Immigrants are an underappreciated force in the US economy: They help boost economic growth, even though many Americans think they steal jobs and sap economic vitality.
President Trump wants to reduce immigration to the United States, starting with his attempted ban on immigrants from 7 predominantly Muslim countries—Iraq, Iran, Syria, Yemen, Libya, Sudan and Somalia. That ban has been temporarily blocked, as courts debate whether it’s legal. But Trump says a revised immigration order is coming soon–and reduced immigration is one part of Trump’s agenda economists worry about. “We already see a fairly subdued outlook for the pace of measured potential growth,” Goldman Sachs said in a recent note to clients. “Immigration restrictions could reduce the economy’s ‘speed limit’ still further.”
New analysis by the Conference Board of actual immigrants from the 7 countries Trump is targeting helps explain why the US economy needs legal immigrants. During the last 10 years, about 230,000 people have entered the US legally from those countries. About 109,000 are in the US labor force. They represent two types of workers, in general—well-educated professionals, including many who came to the US on a student visa, and less-skilled workers who most likely came as refugees.

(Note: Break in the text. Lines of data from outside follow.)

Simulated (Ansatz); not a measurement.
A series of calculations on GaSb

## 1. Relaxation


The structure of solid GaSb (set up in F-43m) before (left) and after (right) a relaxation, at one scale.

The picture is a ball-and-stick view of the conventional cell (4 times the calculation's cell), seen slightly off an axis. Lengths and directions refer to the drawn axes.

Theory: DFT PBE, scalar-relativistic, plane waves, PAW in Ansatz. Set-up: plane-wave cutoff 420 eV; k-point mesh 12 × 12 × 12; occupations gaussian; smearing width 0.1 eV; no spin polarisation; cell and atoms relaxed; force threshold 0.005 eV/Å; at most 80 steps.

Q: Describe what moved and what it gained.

Overall, workers from the Targeted 7 hold more bachelor’s and advanced degrees than US workers as a whole, as this chart shows:
At the lower end of the skill ladder, immigrants from the Targeted 7 are overrepresented in industries such as retail and health care, holding jobs such as food preparation and personal care. Health care in particular is a fast-growing field where the United States seems certain to need more workers in the future, and might even face a labor shortage in some areas.
Immigration is more important to the US economy than it used to be, because the native-born US population is growing more slowly than it has in the past.